Thursday, June 21, 2007

Jack Reacher

“Nobody knew where Jack Reacher was. He had left the Grange Farm two hours after the backhoe had shut down, and there had been no news since.” These are the last lines of Lee Child’s latest Jack Reacher book, The Hard Way. Child is a terrific storyteller and Jack Reacher, a tough ex-army MP, a compelling character. Why? Because we know so little about him. He is literally a man of Mystery – that plus his ability to crush anything that’s thrown at him!

Lee Child gets that what makes a good story a great story is pointing, not explaining. As you race through the entire Jack Reacher series (and I promise you that you will), Reacher’s past emerges in intriguing snippets, not great chunks of backstory. You grow to know him as you do a real person. When you first meet someone, they don’t launch into a detailed narrative of their life – or if they do the relationship is going to be a short one. Sure we do the ‘I am a big Stones fan’ and 'live in the coolest part of (name your own city or town)' shorthand to get that stuff out of the way, but then it’s a far more subtle exchange.

We drastically edit the information we offer. The story we tell about ourselves is as much about the gaps as about the facts. We pump up the Mystery and others jump in to make our story theirs. Lee Child is genius at this. He strips Jack Reacher down to the essentials – this is a man who regards his toothbrush as an important possession! You should try to get to know him.

3 comments:

Kempton said...

Hi Kevin,

Has Jack Reacher been made into a TV series or movie yet? May be I will check those out.

In Canada, Pierre Elliott Trudeau, our former prime minister (one that I hold the highest regard) is a complete mystery to many people until possibly the recent authorized biography "Citizen of the World: The Life of Pierre Elliott Trudeau Volume One: 1919-1968" by John English. A book that I am reading/scanning at the moment. I understand even Trudeau's own auto-biography doesn't go into things in much detailed. John has full and complete access to "a huge trove of letters and personal documents" ... "papers from an extraordinary collection that revals the private hopes, fears, loves, and loathings of Trudeau from his earliest years until his death."

To me, I have always enjoyed biography a lot more than fiction as sometimes (e.g. in the case of Trudeau) real life can be a lot more interesting and instructive than fiction. In fiction, high ideals achieved by heroes are great but they are not comparable to those small victories achieved by people under less than ideal settings. OK, I am seriously biased on this and I probably have not idea what I am talking about here.

Best Regards,
Kempton

Susan956 said...

Ever have what I call a "Fame Moment"?

You know: the part of the movie where the spontaneous dancing is happening in the street. Haven't you ever been somewhere and LONGED for that to happen? I have and do.
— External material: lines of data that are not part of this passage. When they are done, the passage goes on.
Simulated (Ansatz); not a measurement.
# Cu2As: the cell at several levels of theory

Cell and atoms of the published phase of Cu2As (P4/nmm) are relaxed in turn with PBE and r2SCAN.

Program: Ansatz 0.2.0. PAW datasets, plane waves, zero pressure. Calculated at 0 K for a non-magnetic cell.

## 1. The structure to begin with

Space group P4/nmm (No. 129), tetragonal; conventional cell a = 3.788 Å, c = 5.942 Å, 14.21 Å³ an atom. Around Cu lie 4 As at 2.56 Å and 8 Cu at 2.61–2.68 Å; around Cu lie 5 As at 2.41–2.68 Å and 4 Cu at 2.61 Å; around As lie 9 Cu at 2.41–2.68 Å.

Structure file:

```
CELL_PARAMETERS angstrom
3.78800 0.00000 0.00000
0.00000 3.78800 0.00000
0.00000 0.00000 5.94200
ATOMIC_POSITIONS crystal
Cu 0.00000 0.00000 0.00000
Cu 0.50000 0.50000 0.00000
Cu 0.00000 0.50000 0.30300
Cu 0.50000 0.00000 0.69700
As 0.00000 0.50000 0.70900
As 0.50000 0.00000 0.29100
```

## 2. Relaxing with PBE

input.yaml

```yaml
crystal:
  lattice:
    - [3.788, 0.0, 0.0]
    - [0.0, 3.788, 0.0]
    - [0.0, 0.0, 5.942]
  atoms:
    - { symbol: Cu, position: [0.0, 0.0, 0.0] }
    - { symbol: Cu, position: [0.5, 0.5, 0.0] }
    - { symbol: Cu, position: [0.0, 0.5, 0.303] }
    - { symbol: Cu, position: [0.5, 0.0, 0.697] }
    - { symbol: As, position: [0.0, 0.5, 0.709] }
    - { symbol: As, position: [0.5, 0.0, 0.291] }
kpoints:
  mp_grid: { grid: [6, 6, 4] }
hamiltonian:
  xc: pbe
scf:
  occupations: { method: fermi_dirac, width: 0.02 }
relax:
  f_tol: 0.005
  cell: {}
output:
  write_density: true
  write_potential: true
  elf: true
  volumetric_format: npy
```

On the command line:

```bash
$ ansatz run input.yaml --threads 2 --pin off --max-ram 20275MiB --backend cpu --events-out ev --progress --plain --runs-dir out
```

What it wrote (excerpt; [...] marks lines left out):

I have movers bring my things into an apartment this morning and at one point was helping one with small objects. The lift sailed away from us at one point and returned and the doors opened...a beautifully suited man was nudging my mannequin dummy prone on the lift floor urging it to "wake up..wake up".

I was JUST so delighted.

I know this article is about Reacher and I have already absorbed and done a thousand conceptual jumps. I'll be back sooner or later :-)

Susan956 said...

Ok..ahem..back in the time continuum.. :)

Have you ever noticed that at a party if you totally ignore someone or don't look at them that eventually they wonder why and wind up coming to talk to you? Not all the time..but it often happens.

The admonition in my narrative field that parallels "pointing, not explaining" is "show don't tell". I've had to radically alter my expression form to work in this field because I tend to be analytical and sometimes overly so.
Reflexive work obviously *does* build in analysis however it is the *way* this is done that counts.

And for budding writers et al..don't think more experienced folk don't receive rigorous reviews on their work. I sent my book at one point to a US writer/academic I really admire and he was more than to the point about flaws he saw in the work (one of them being show don't tell). He also commented on tortured writing and how far one should go in revealing inner agonies or the back story as Kevin has described it today. It was an extremely valuable experience for me and I didn't take offence or become precious because I really trusted his judgment. I am also confident enough to reject views I don't agree with.

I think it pays to remember that what WE may find absorbing about our background may be a total turn off bore of bores (to borrow a phrase from the Victor of Dibley series) to someone else. It sounds like Reacher tends to keep the reader in the now propelling forward (good state) with just that soupsant of background to allow you connectivity and a frisson of intimacy.